For one thing, this can only be justified using 20/20 hindsight. What if the Japan didn’t surrender after the second atomic bomb was dropped? If you keep using them, then you will eventually reach the point where the death toll in the “mass destruction” scenario exceeds your “invasion” scenario estimates anyway.
Secondly … If the estimated casualty count of an invasion is too high, then don’t invade at all. It’s not like Japan was located on the U.S. border and would be a threat to the U.S. indefinitely. Its ability to project military force over long distances had ended long before August of 1945.
Hiroshima was a major port and a military headquarters, and therefore a strategic target.
Hiroshima was chosen as the first target due to its military and industrial values. As a military target, Hiroshima was a major army base that housed the headquarters of the Japanese 5th Division and the 2nd Army Headquarters. It was also an important port in southern Japan and a communications center.
https://ww2db.com/battle_spec.php?battle_id=49
That is the most idiot thing I’ve heard in a while. Just don’t invade! Wow, they really needed you around in 1945. I guess the hell with the thousands of US POWs in Japan. Just abandon them to save enemy lives.
You have the viewpoint of someone who never spend a day in uniform.
Tell us how you explain to families of POWs that you have abandoned their son to his fate to protect Japanese lives.
Your wrong.
“Invading Japan would have cost millions of lives.”
For one thing, this can only be justified using 20/20 hindsight.”
Not to a US military that just wrapped up the incomplete battle of Okinawa. We basically sealed off the northern half of the island and called it a win. It was a horrific battle on the first home island. We knew exactly what would happen invading the rest of Japan. Postwar intelligence confirmed they were right.
It’s called complete unconditional surrender period. No quarter given. Total war.
>>I never understood this silly rationale for dropping atomic bombs on civilian populations: “Invading Japan would have cost millions of lives.”

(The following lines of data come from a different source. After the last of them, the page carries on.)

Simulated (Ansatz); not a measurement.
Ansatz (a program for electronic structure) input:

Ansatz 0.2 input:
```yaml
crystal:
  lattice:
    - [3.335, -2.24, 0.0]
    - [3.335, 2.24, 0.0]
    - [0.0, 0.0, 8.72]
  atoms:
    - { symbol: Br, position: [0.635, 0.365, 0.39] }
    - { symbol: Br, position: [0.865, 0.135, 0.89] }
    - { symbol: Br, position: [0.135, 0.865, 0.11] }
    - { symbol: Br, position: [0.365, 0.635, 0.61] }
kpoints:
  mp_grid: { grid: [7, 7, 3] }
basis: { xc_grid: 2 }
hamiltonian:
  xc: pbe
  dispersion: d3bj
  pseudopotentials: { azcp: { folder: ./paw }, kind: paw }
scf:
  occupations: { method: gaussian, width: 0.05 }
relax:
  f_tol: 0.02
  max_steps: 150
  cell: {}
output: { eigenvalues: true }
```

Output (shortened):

Invading Japan would have cost millions of *American* lives. It’s not our job to minimize enemy casualties; that’s the enemy commanders job.
Continuing the war would have caused MORE DEATH than ending the war even by the brutal means of using two nukes. A lot of people were dying every day that war continued.
Sitting back and waiting would have resulted in those deaths continuing AND 4-6 million Japanese starving to death in the next 6 months. So no, even sitting back and just blockading and bombing as usual was a more expensive option in terms of the total number of deaths.
” never understood this silly rationale for dropping atomic bombs on civilian populations: “Invading Japan would have cost millions of lives.”
For one thing, this can only be justified using 20/20 hindsight. What if the Japan didn’t surrender after the second atomic bomb was dropped? If you keep using them, then you will eventually reach the point where the death toll in the “mass destruction” scenario exceeds your “invasion” scenario estimates anyway.”
Silly rationale??!! Really? Apparently, you’re not aware of the context in which the decision was made. The island (Tarawa, Peleilu, Iwo Jima, Okinawa, etc) fighting throughout the Pacific was brutal with the Japanese fighting to the last man (their militaristic culture forbade surrender). Civilians were jumping off cliffs (some holding children) to their deaths based on Japanese propaganda regarding the Allies. The proposed invasion scenario of millions of deaths was very plausible based upon this history. Also, remember that the Japanese were still in Manchuria working to death thousands of prisoners/day. Their militaristic, fanatical culture simply wouldn’t allow for a surrender as noted above.
The only way you break that is to break their will. Seeing that surrender would not be the case, the two choices Truman had were both horrible; in my view, he made the “less bad” of the two. To underscore the Japanese fanaticism, they only surrendered six days after THE SECOND BOMB was dropped on Nagasaki.
As for 20/20 hindsight, here’s where that comes in. Dropping those bombs, as horrible as it was, probably saved lives in the future as it dissuaded countries from using more powerful weapons.
Totally blockading Japan and waiting for them to surrender due to starvation would have taken who-knows-how-long, and meanwhile you are still losing people. Additionally, the Japanese still had over one million troops throughput China and great Asia. We had to force their surrender.
The Japanese political and military structure had to be destroyed. They would have remained a continuous threat otherwise.
If they had not surrendered after Nagasaki, we would have invaded on schedule. As more bombs (maybe a dozen) came online, they would have been employed as tactical nuclear weapons, including on the advance across the Kanto Plain to Tokyo.